Malians took part in the country’s presidential election on Sunday, but many experts say the rushed vote is not legitimate because many citizens were prevented from taking part due to security concerns. Many are also questioning France’s role in the poll.
The voting took place at around 21,000 polling stations across
the country, with news agencies reporting a good turnout despite
Islamist militants’ promises to attack polling stations.
The threats came although France has labelled its military
campaign – which began in January against al-Qaeda-linked
fighters occupying the north of the country – “a success.”

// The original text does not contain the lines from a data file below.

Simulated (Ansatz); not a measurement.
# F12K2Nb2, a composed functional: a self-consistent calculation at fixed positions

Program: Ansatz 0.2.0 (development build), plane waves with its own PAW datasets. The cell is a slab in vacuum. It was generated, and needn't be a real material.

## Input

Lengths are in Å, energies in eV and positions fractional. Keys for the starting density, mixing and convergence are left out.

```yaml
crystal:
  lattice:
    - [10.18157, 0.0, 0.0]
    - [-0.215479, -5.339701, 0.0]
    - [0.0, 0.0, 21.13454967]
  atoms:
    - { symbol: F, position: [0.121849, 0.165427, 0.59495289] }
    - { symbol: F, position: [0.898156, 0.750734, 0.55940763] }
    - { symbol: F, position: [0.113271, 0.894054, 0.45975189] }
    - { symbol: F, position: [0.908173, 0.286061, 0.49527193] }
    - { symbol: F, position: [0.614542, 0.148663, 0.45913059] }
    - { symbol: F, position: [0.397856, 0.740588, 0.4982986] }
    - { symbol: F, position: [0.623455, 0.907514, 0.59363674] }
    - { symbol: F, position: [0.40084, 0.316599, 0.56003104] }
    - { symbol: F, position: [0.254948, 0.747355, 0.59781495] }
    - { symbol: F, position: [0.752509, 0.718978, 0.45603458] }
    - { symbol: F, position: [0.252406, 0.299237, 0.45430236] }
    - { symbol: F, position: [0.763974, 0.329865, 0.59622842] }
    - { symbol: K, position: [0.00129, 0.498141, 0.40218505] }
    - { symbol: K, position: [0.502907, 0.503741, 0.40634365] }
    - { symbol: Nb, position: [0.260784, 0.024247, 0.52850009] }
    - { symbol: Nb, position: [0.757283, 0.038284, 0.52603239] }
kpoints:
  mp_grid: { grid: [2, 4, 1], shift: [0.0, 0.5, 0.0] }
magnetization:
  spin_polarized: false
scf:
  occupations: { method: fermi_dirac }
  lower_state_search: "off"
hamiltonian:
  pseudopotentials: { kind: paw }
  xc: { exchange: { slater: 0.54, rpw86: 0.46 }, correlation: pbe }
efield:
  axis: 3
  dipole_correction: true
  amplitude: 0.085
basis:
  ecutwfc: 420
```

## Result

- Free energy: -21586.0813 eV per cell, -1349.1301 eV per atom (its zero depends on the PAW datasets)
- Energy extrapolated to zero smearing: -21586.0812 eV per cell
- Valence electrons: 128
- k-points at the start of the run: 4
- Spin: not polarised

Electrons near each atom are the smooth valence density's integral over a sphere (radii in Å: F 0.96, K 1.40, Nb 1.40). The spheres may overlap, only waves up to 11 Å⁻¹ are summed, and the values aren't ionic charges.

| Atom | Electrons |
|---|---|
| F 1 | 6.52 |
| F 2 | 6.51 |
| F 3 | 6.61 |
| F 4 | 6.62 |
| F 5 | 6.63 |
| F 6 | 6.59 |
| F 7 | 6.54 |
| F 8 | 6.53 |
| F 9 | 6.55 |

The campaign was launched shortly after an army coup ousted
Malian president Amadou Toumani Tourea.
While there were queues outside polling stations in the Malian
capital of Bamako, there were organizational problems in the
north, with many people unable to determine the correct voting
location.
“Put it this way: if I was in northern Mali, I would be
hesitant to go to the polling station,” author and historian
Gerald Horne told RT. “It was not long ago that those
militants, so-called the Islamists, were actually ruling that
part of the country. We recall the devastation and havoc they
brought in terms of beating women in the streets, in terms of
destroying valuable manuscripts stretching back centuries, which
actually revealed the intellectual firepower that then existed in
that part of Africa.”
Nationwide polls were due to open at 08:00 GMT, although Reuters
reported delays as election workers awaited last-minute
deliveries of voting materials.
More than half a million Malian citizens were unable to cast
their ballots because they were previously removed from their
homes by violence and forced to move to other regions of the
country or find refuge in neighboring states.
With so many people excluded, the election has turned into “a
farce,” investigative journalist Gearóid Ó Colmáin told RT.
“The ID cards, which they use as registration cards, were
distributed in April. But normally it takes six months, maybe 12
months – particularly in a country like Mali – to distribute
cards like that,” he explained. “You have thousands of
refugees in neighboring countries – they haven’t been able to
vote. There’s been practically very little debate about this.
This is only a few months, remember, after major war. This is
absolutely impossible.”
“The whole idea now is to legitimize the French intervention.
There’ll be trouble ahead because most likely we’ll have a
partition of the country in the next few months,” Colmain
added.
Twenty-seven candidates are hoping to become Mali’s next
president, most of whom are established figures that have been
involved in the country’s politics for around two decades.
The two favored candidates are believed to be Ibrahim Boubacar
Keita – known universally as IBK - and Modibo Sidibe, both of
whom are former prime ministers.
Colmain described both IBK and Sidibe as being pro-French
politicians, saying that “if one of these two candidates wins
then the election would be a success” for Paris.
“The candidate they don’t want to win is Dr. Oumar
Mariko,” he stressed. “He represents national interests.
He has a popular mass movement behind him, but hasn’t had the
time really to organize his supporters because the elections have
been too rathe.”
Horne echoed Colmain’s stance on the issue, saying that “the
leading candidates are in the French sphere of interests, which
seems to me to be the root of a problem – that is to say, the
French neo-colonialism in that part of Africa.”
Prior to the invasion, French President Francois Hollande said
that Mali’s very existence was under threat from terrorists whose
“brutality and fanaticism is known across the world” and
stated the need to protect Mali’s population and 6,000 French
citizens living there.
France counts on a successful win for Sidibe or IBK, hoping it
will allow Paris to scale down its military presence in Mali -
which was a French colony until 1960. There are currently around
3,000 French troops serving in Mali.
The UN has announced that it is ready to deploy a 12,600-strong
peacekeeping contingent to Mali.
Before the turmoil which began last year, Mali had created a
reputation for stability by becoming Africa's number three gold
producer.
The EU has promised the nation three billion euros (US$3.9
billion) for reconstruction after it elects a new president.
But Horne believes that it’s the European Union which is
responsible for putting Mali into its current state in the first
place.
“The EU should basically own up to its initial blunder in
terms of many EU nations – Paris and London, not least –
contributing to the fiasco in Mali by toppling the regime of
[Muammar Gaddafi] in neighboring Libya. Basically toppling that
regime contrary to the original understanding of UN resolutions
of 2011,” he explained.
If no candidate wins over 50 per cent of the vote on Sunday, a
second round of the election will take place on August 11.